Grupa Lotos SA, Poland's second-biggest refiner, is planning by the end of this year to decide on building a 12 billion-zloty petrochemical plant with Grupa Azoty SA.



Grupa Lotos SA, Poland’s second-biggest refiner, plans to raise about 1 billion zloty ($318 million) from a share sale this year to fund expansion.

The Gdansk, Poland-based company plans to sell as many as 55 million new shares to current shareholders, it said in a regulatory statement. That accounts for 42% of its current 129.9 million outstanding shares.

“We plan to spend all proceeds from the share sale on future investments,” deputy CEO Mariusz Machajewski said in an e-mailed statement.

Lotos is seeking to boost upstream investments locally and beyond the country’s border by developing existing sites and purchasing licenses to increase oil production to about 1.2 million tons by 2016 from 0.5 million tons now. It wants to buy a Norwegian offshore oil field, it said in February, and is also planning by the end of this year to decide on building a 12 billion-zloty petrochemical plant with Grupa Azoty SA.

“The share sale was expected, but is to happen earlier than planned,” said Wojciech Kozlowski, a Warsaw-based analyst at Espirito Santo Investment Bank. “Lotos has many investments plans, but the lack of detailed presentation of the share sale goals is negative.”

Government Stake

Lotos owners will vote on the rights offering plan on Sept. 8. Still, the sale will depend on the Polish government buying new shares. The government holds 53.2% of Lotos, and according to the company, the majority owner will use the Companies Restructuring Fund to pay for the shares. Any share issue that would cut its stake to below 50% would require an amendment to the state policy for the oil industry.
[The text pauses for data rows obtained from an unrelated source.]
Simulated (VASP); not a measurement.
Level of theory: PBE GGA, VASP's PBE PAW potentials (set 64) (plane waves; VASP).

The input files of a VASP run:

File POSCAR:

The fund, which is financed by proceeds from state-controlled asset sales, had 2.49 billion zloty in assets at the end of 2013, according to a report by Supreme Audit Chamber.

The State Treasury “isn’t surprised” by the company’s decision to sell shares, ministry spokeswoman Agnieszka Jablonska-Twarog said. A final decision will be announced on the shareholders’ meeting, she said.

Lotos set the record day in the rights issue for Nov. 18 and plans to complete the offering by the end of this year, it said. One Lotos share will grant owners one rights issue.

Financing Azoty

If new shares are issued, it would be Lotos’ first capital increase since April 2005 when the company also raised 1 billion zloty, data compiled by Bloomberg show. Machajewski said in March that the company won’t be able to provide “substancial” financing for the Azoty project without capital increase.

Lotos’s net debt stood at 6 billion zloty at the end of the first quarter and its financial leverage, or net debt to equity, was at 66%. The company took out a $1.75 billion 12-year loan in 2008 to finance the expansion of its Gdansk refinery by 50%. The ratio compared with 33% at its bigger competitor, PKN Orlen SA.

“The rights issue is not particularly surprising, as we have always highlighted that Lotos’s balance sheet was weak and unable to support further large-scale investments,” Wood & Co.’s analysts Bram Buring and Robert Rethy said in a research note. “We would not expect all shareholders to be willing to provide additional funds to the company, although the government and several large core domestic shareholders may ensure a fairly large take up of the rights.”

No Comment

Ewa Radkowska-Swieton, the chief investment officer at ING Groep NV’s Polish pension fund unit, the second-largest investor in Lotos with 6.2%, declined to comment on the fund’s decision.

Lotos, which has been on the lookout for exploration assets in Norway, is seeking to reclaim losses it made on the North Sea Yme oil field. Earlier this week, it said it wrote down an additional 545 million zloty on the Yme project, which will cut its first-half net income by about 191 million zloty.